|Ground:||Kennington Oval, Kennington|
|Scorecard:||England v Pakistan|
|Player:||DB Hair, Inzamam-ul-Haq|
|Event:||Pakistan in British Isles 2006|
DateLine: 29th August 2006
Darrell Hair has apologised for the e-mail he sent offering to resign as an umpire in exchange for 500,000 dollars after the ball-tampering row which cut short the fourth Test between England and Pakistan at The Oval.
The apology came as, in a separate move, the Australian was withdrawn from standing in an English 2nd XI Championship fixture by the England and Wales Cricket Board (ECB).
"I wish to apologise to all of my family, friends and supporters because I somehow feel that I may have let them down simply by sending an ill-advised but entirely confidential e-mail," Hair, who later rescinded his offer, was quoted in Tuesday's edition of Britain's The Times newspaper as saying.
"This has given other people the opportunity to question my motives," he added.
Hair, who now lives in England, was due to umpire a 2nd XI Championship match between Derbyshire and Gloucestershire at Chesterfield starting Wednesday.
However, the ECB's umpires and operations manager, Chris Kelly, told AFP in Bristol via telephone Tuesday that Hair would no longer be officiating in that match.
"It's an inappropriate time for him to do the match with what's going on. There are lots and lots of issues," Kelly said.
On Monday, the International Cricket Council (ICC) - which made Hair's email correspondence with it public last Friday - announced it had cancelled an emergency board meeting schedule to take place at its Dubai headquarters this Saturday.
The meeting had been called following Pakistan's fourth day forfeit at The Oval, a decision that saw England awarded a victory that saw them claim the four-match series 3-0.
The tourists refused to take the field at the south London ground a week last Sunday having earlier been penalised five runs for ball-tampering by umpires Hair and West Indian colleague Billy Doctrove - a move that led to the first forfeit in 129 years of Test cricket.
Pakistan captain Inzamam-ul-Haq was then charged with ball tampering and bringing the game into disrepute, throwing the future of his team's tour of England into doubt.
Both Inzamam's case, still to be heard, and Hair's future as an umpire were set to be discussed at the meeting which had led to speculation over whether the board had the power to throw out the case against Inzamam.

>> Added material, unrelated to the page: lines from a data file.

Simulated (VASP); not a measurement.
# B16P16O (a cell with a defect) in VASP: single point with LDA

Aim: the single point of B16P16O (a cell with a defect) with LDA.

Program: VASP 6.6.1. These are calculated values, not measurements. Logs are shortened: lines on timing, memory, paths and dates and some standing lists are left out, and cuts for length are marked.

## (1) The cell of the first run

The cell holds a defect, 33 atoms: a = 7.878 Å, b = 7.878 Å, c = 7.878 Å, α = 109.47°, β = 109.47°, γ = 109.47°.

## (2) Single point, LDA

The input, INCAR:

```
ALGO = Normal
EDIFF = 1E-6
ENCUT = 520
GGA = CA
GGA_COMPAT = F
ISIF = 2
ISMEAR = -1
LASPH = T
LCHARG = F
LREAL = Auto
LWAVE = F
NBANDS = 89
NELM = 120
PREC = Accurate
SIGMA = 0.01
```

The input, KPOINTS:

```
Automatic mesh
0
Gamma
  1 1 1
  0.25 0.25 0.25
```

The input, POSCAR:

"The original intention was to seek legal advice concerning the executive board's powers but I do not believe it is necessary to obtain that advice," ICC president Percy Sonn said in a statement Monday.
"We have processes in place to deal with code of conduct matters and we should not seek to interfere with it," the South African added.
Pakistan Cricket Board Chairman Shaharyar Khan said: "We understand the need for the hearing to go ahead for the reasons explained by the ICC President Mr Sonn."
The date for Inzamam's hearing will be confirmed in due course but it is likely to be in the second half of September, the ICC statement added.
It was originally scheduled to take place in London last Friday but was postponed because ICC chief match referee Ranjan Madugalle was unable to hear the case because of family illness.
Inzamam, if found guilty, could face a ban that would force him to miss October's ICC Champions Trophy one-day tournament in India.
Pakistan returned to cricket action with a five-wicket victory in their first Twenty20 international, against England, at Bristol on Monday.
The teams are scheduled to begin a five-match one-day series Wednesday with a day/night contest in Cardiff.